Solar, wind, battery storage, energy efficiency, and demand flexibility can reliably replace coal in Alberta at less cost than new gas plants, according to “game-changing” new analysis released last week by the Calgary-based Pembina Institute.

“Canadians don’t need to make financial sacrifices when choosing clean, renewable sources of electricity—the low-carbon option is cheaper for consumers, without subsidies, and delivers the same services as natural gas,” said National Strategy Director Josha MacNab. 

“This is a game changer,” MacNab noted. “Clean energy portfolios are reliable, economically viable, and technologically practical. And that will be good for our wallets as well as for human health and the health of the planet.”

“Clean energy portfolios offer employment and economic development opportunities that should be paired with training and support programs so Albertans have careers in the rapidly-expanding global clean energy industry,” said Pembina Alberta Director Duncan Kenyon.

“Across Alberta, municipal leaders want to bring the benefits of renewable energy development to their communities,” added Clean Energy Director Binnu Jeyakumar. “This study proves they’re on the right path.”

The study shows the combination of technologies providing “the same services as new gas plants, even in peak demand scenarios,” Pembina writes in a release. “The analysis, which uses modelling provided by the Rocky Mountain Institute, shows that when the lifetime output from portfolios of renewable energy is compared against the energy generated at gas plants, the renewable energy will cost C$9 to $24 less per megawatt hour than energy from gas plants that generate power on a steady basis and those producing it at peak hours.”
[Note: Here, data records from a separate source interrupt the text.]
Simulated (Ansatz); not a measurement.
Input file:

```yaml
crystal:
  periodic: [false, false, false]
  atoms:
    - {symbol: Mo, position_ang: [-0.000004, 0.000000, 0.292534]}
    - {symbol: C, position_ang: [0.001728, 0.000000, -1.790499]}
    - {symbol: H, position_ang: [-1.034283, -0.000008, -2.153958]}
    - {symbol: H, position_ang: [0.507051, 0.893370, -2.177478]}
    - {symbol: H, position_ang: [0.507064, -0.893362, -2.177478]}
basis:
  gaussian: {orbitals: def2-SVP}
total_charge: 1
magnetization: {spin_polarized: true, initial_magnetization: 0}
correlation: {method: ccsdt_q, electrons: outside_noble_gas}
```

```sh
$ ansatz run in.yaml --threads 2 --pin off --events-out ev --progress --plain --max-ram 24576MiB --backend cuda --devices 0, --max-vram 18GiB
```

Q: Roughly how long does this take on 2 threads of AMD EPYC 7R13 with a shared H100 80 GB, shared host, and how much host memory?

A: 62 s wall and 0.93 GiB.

The savings are largely due to the plummeting cost of renewables and storage, Pembina adds—a trend that is set to continue in the years ahead. “The technology prices of wind, solar, and battery and energy storage have fallen by 66%, 86%, and 73% respectively since 2009-10,” the release notes, and “data from 2017 suggest wind and solar power sources are already more economical to run than coal or nuclear power plants.”

While the analysis was limited to one Canadian province, “the positive results show the need to conduct further analysis in Saskatchewan, New Brunswick, and Nova Scotia,” Pembina adds. “All of those provinces, like Alberta, will be considering new energy options as coal plants are phased out over the next decade.”